According to the Toronto Star, the government will open an auction for 300 licences to sell alcohol at grocery stores, with no one chain being allowed to own more than 25 per cent of the licences.

Thomas asked what’s to stop a large convenience store chain from outbidding the grocery chains, which would allow beer and wine to be sold at corner stores across the province — a situation the premier has objected to openly.

Thomas represents more than 5,000 employees at the province’s LCBO stores. He insisted his objections aren’t based on securing his members’ jobs, and said his members could in fact benefit from increased jobs in warehousing and logistics if more retailers are allowed.
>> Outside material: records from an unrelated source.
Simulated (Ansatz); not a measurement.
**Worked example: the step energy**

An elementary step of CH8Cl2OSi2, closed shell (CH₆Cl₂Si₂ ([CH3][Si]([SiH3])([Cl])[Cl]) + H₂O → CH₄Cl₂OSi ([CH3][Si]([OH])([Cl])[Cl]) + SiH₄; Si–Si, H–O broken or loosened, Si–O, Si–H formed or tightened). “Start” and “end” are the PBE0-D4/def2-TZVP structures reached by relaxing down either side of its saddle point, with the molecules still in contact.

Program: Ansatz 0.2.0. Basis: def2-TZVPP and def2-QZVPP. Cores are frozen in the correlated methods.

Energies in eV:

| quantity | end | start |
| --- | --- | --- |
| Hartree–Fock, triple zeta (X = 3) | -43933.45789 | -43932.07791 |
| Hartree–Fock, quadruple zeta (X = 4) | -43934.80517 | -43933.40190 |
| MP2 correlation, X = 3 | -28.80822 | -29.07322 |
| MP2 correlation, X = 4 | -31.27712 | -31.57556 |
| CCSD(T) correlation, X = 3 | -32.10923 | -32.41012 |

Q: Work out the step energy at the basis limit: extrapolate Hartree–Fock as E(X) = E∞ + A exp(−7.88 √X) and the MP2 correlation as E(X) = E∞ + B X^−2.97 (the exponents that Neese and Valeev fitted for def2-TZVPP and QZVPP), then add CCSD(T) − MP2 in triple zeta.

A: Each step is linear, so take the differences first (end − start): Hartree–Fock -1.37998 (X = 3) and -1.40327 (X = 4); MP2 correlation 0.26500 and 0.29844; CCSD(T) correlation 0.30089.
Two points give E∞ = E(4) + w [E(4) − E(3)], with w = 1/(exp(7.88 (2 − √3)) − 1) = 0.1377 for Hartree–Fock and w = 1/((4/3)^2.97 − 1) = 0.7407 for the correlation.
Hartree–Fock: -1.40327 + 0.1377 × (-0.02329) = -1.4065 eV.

Conrad Black | January 10, 2015 | The National Post

As I was sitting down to write about the atrocity in France, my wife Barbara hove into view, always a delicious sight, and announced that she was writing elsewhere on the same subject and that I could not do it. So I will not, other than to say that France had to admit more than a million Algerian Muslims in the mid-sixties, who had been loyal to France in the savage war of independence in that country, as well as a million European Algerians. It has been comparatively indulgent of Muslims since then, but this incident, or a few others like it, will motivate France to lead the Western counter-attack against militant Islam that should have been launched by our united civilization many years ago. Just as the French periodically become bored with life in their legendarily rich country of fine weather, food and wine, and tear up paving stones and hurl them across barricades at the police until bourgeois fear of economic loss reasserts itself and reaction takes over; when French possession and enjoyment of their country is threatened, the national faith in liberty, equality and fraternity will give way to more systematic repression of violent Islamists than would be acceptable in an Anglo-Saxon democracy.

When the Islamist threat is no longer theoretical or just a matter of ethnic slurs or offensive caricatures, and that time should have come after the massacre of 10 journalists in a newspaper office and of two policemen guarding it, in France there will be none of the faddish and abusive meddling of human rights commissions such as persecuted Mark Steyn and Ezra Levant in this country. Since the barbarians comingled with the Romanized Gauls 1,500 years ago, no one has displaced the French from their complete cultural occupation of la douce France. Those who have tried, including the Moors, the Plantagenet kings of England, and the German Empire and Third Reich, were a great deal more formidable and comparatively numerous than the venomous rag-tag of contemporary Islamist terrorists. Vive la France, which now awaits the continuator of Charles Martel, Joan of Arc, and Charles de Gaulle; a relatively easy victory awaits him or her.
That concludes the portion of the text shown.